Wang et al. Prove First Risk Bounds for KANs with DP-SGD and Correlated Noise
New analysis shows correlated noise improves privacy-utility tradeoff for KANs, closing gap to practice.
A team of researchers led by Puyu Wang (TU Kaiserslautern) and including Jan Schuchardt, Nikita Kalinin, Junyu Zhou, Sophie Fellenz, Christoph Lampert, and Marius Kloft have published a groundbreaking theoretical analysis of Kolmogorov-Arnold Networks (KANs) trained with differentially private SGD (DP-SGD) using correlated noise. Their paper, posted on arXiv, provides the first population risk bounds for KANs under mini-batch SGD with gradient clipping, covering both non-private and DP-SGD settings. Unlike prior work that assumed full-batch gradient descent and independent noise, this new analysis tackles mini-batch SGD—the standard training recipe for modern networks—and temporally correlated noise, which empirically offers a more favorable privacy-utility tradeoff than independent noise. The results unify and sharpen earlier full-batch independent-noise bounds for KANs by the same group.

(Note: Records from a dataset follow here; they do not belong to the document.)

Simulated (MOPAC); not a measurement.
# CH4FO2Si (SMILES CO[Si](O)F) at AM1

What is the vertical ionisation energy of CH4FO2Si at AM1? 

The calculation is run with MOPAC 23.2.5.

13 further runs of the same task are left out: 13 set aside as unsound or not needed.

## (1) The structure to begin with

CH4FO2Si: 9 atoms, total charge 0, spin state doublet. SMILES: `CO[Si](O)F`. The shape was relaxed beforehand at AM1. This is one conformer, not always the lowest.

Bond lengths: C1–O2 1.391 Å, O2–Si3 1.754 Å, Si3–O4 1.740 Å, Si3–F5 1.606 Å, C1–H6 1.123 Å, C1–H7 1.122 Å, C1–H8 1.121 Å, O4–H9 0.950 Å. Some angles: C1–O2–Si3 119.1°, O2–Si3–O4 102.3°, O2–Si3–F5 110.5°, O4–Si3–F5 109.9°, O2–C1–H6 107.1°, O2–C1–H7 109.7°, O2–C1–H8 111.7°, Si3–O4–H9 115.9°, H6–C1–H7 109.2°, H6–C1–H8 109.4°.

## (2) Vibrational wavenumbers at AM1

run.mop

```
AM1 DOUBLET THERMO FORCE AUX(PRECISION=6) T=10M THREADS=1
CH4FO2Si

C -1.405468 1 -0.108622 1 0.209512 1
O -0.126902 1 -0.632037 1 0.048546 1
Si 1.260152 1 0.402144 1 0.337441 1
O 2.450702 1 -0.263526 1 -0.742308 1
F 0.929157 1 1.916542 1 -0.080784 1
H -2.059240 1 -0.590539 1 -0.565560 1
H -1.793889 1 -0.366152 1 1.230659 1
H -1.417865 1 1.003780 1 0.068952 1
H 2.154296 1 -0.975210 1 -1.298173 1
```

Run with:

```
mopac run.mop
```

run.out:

The technical core of the paper addresses the major challenges of analyzing correlated-noise DP training in the non-convex regime. Temporal dependence breaks the conditional-centering structure of standard one-step SGD arguments, and the projection step obstructs exact cancellation of correlated perturbations. The authors overcome these difficulties with an auxiliary unprojected dynamics, a shifted iterate that absorbs the current noise perturbation, and a high-probability bootstrap that certifies when the projection is inactive. Combining this optimization analysis with a stability-based generalization argument yields the stated population risk bounds. To the best of the authors' knowledge, this is the first optimization and population risk analysis of a correlated-noise mechanism for DP training in non-convex learning, opening the door to more practical differential privacy guarantees for neural networks.
- First population risk bounds for KANs trained with mini-batch SGD (standard practice), not just full-batch GD.
- Correlated Gaussian noise in DP-SGD provably improves privacy-utility tradeoff over independent noise for KANs.
- New mathematical techniques (auxiliary unprojected dynamics, shifted iterates) handle temporal dependence and projection obstructions.
Why It Matters
This brings DP theory closer to real-world KAN training, promising better privacy with less utility loss.